Assuming the analogy of a compressible fluid, we can attempt to derive the relationship between \(\rho\) and \(v\) from first principles by seeing what happens in an infinitesimal region of fluid.
In two dimensions, imagine a region of fluid delineated by the box \([x_1, x_1 + \delta x_1] \times [x_2, x_2 + \delta x_2]\):
\[\begin{array}{rc} \delta x_2 & \begin{array}{c} \hline \\ \qquad \\ \hline \end{array} \\ (x_1, x_2) & \delta x_1 \end{array}\]From time \(t\) to \(t + \delta t\), what is the change of mass of fluid in this region? This can be calculated in two ways.

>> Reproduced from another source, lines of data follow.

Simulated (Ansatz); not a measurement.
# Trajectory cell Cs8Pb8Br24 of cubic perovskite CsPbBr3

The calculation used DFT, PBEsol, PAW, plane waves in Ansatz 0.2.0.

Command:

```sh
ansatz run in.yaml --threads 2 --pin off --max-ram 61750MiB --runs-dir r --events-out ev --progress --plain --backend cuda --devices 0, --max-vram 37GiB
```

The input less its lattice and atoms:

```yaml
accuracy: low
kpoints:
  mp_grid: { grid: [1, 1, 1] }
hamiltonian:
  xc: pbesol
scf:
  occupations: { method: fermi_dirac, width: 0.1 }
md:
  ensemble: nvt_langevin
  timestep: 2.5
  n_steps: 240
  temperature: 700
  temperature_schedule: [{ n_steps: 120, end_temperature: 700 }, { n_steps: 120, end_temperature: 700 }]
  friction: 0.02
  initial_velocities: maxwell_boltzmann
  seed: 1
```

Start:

Firstly, it is equal to the timederivative of the density of the fluid, multiplied by the volume of the region:
\[\begin{equation} \label{eq:mass_flow_into_region_from_density_derivative} \textcolor{red}{ \delta x_1 \cdot \delta x_2 \cdot \delta t \cdot \partial_t \rho(x_1, x_2, t) } \end{equation}\]But secondly, it is also equal to the amount of fluid that flows into the region, minus the amount that flows out. This is equal to the amount of fluid flowing orthogonal to the region boundary in the inwards direction, which is equal to the area of the boundary multiplied by the mass flow multiplied by the time interval. Along the left boundary, this is equal to
\[\textcolor{green}{\delta x_2 \cdot v(x_1, x_2, t) \cdot \rho(x_1, x_2, t) \cdot \delta t}\]Along the right boundary, we have a similar expression, but with a minus sign since this corresponds to fluid flowing out, and with \(x_1\) shifted to \(x_1 + \delta x_1\):
\[\textcolor{orange}{ \delta x_2 \cdot v(x_1 + \delta x_1, x_2, t) \cdot \rho(x_1 + \delta x_1, x_2, t) \cdot \delta t}.\]Summing these two terms yields
\[\begin{align*} \delta x_2 \cdot \left( \textcolor{green}{v(x_1, x_2, t) \cdot \rho(x_1, x_2, t)} \textcolor{orange}{ v(x_1 + \delta x_1, x_2, t) \cdot \rho(x_1 + \delta x_1, x_2, t)} \right) \cdot \delta t \\ \approx  \delta x_2 \cdot \frac{\partial}{\partial x_1} ( v(x_1, x_2, t) \rho(x_1, x_2, t)) \cdot \delta x_1 \cdot \delta t \end{align*}\]If we also include similar terms for the bottom and top edges, including these as well yields the mass flow into the region as
\[\textcolor{blue}{ \delta x_1 \cdot \delta x_2 \cdot \delta t \cdot \nabla \cdot (\rho v)}\]Equating this expression with \(\eqref{eq:mass_flow_into_region_from_density_derivative}\) and cancelling the common \(\delta x_1 \cdot \delta x_2 \cdot \delta t\) terms then yields
\[\textcolor{red}{\partial_t \rho(x_1, x_2, t)} \approx \textcolor{blue}{ \nabla \cdot (\rho v)}.\]This is the continuity equation. We can prove this formally for probability flow.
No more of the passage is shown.